Without further ado, here is my presentation menu (recipes to follow once I finish tomorrow’s newsletter):

Scallop Kebabs on Rosemary Skewers
This appetizer features plump bay scallops threaded onto skewers made of rosemary twigs stripped of their needles (except for a decorative tuft at one end), along with squares of roasted red bell pepper and chunks of sweet red onion, then seared over hot coals onto which the rosemary needles have been scattered, adding their fragrance to the smoke. The kebabs are presented on oblong stoneware plates and decorated with a squiggle of bright green rosemary oil.

Rosemary’s Baby… Back Ribs
These ribs are so good, you suspect the chef of making a deal with the devil. Tender baby-back ribs are smoked over indirect heat infused with rosemary twigs, then glazed with a molasses-rich barbecue sauce. Served separated into individual ribs arranged into a five-pointed upside-down star around a scoop of the amazing, the incomparable, the ambrosial T.D.’s Baked Beans, on a round black-glass plate (thus forming the Barbecue Pentagram whispered of in the BBQronomicon).

Rosemary Roasted Chicken
Sometimes, Iron Chef contestants get caught up in theatrical presentations of stunt-food, and forget that the classics, done impeccably, often garner the most enthusiastic accolades. This dish presents the humble chicken, elevated to the sublime by handfuls of Silver Spires rosemary stuffed into the bird’s body cavity to perfume the meat as it roasts. The challenger has inserted sprigs of Tuscan Blue rosemary beneath the skin of the breast in a decorative spray, which will delight the eyes of the judges before the Chef carves the bird at tableside and serves it with a timbale of mashed maple sweet potatoes.

Rosemary/Lemon Sorbet
After a somewhat heavy meal, a light dessert to sing your hunger to its slumber. Tuscan Blue rosemary infuses a simple sugar syrup that is then strained and used to make a lemon-herb sorbet, tinting the resulting dessert the palest yellow-green. The piney undertone of the rosemary combines with the tartness of the lemon to make a flavor combination reminiscent of mangoes – as smooth and refreshing as the voice of Rosemary Clooney. Served in a frosted champagne glass with a scatter of blueberries for color and garnished with a sprig of Golden Rain rosemary.

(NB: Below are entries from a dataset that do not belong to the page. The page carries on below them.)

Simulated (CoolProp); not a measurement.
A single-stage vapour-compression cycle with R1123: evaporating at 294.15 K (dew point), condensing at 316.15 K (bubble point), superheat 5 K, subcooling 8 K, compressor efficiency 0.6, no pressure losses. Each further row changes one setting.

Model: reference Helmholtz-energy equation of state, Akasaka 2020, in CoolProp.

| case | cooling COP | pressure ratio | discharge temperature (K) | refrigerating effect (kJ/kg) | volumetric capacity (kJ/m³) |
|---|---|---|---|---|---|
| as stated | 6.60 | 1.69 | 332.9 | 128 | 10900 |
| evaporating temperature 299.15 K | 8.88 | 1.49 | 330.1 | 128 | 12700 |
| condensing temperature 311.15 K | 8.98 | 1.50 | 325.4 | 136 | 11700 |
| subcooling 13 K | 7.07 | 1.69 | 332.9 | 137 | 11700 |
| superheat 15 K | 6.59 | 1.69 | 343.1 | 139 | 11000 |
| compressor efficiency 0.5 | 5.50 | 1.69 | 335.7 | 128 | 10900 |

Note: Recipes are being presented in a different format. Ingredients are italicized in the descriptions.

Scarborough Fare

Brown the bones of 1 medium sized cooked chicken in * 1 tbsp olive oil, 1 tbsp butter.* about ten minutes. Add one chopped onion, and four stalks of chopped celery. Saute an additional 5-10 minutes until veggies are carmelized. Add two quarts of water and allow to simmer over low heat for 2 hours. Strain and salt to taste. Bring back to boil and add several sprigs each of fresh parsley, sage, rosemary, and thyme. Crack 3 large fresh eggs into broth and stir lightly to give egg drop texture. Serve immediately.

Rub chicken breasts with a light mixture of parsley, sage, rosemary, and thyme dried spices grill lightly, drizzling lemon juice on each side. Slice into strips. Arrange on a bed of fresh spinach, leaving space in center for soup tureen. Sprinkle fresh boiled sweet corn (1/2cup on top of spinach.

Make the dressing by sauteeing fresh finely chopped parsley sage, rosemary, and thyme in ¼ cup olive oil. Allow to cool and combine with 1/4 cup balsamic vinegar. Pour over salad.

For the eggs, cut 1 hard-boiled egg per serving in half. Remove yolk. Combine yolks with mayonaise, dijon mustard, chopped jalapeno, paprika, and black pepper beat into a thick creamy mixture and restore into egg white. Place egg halfs white upside down, and push rosemary needles to resemble a porcupine.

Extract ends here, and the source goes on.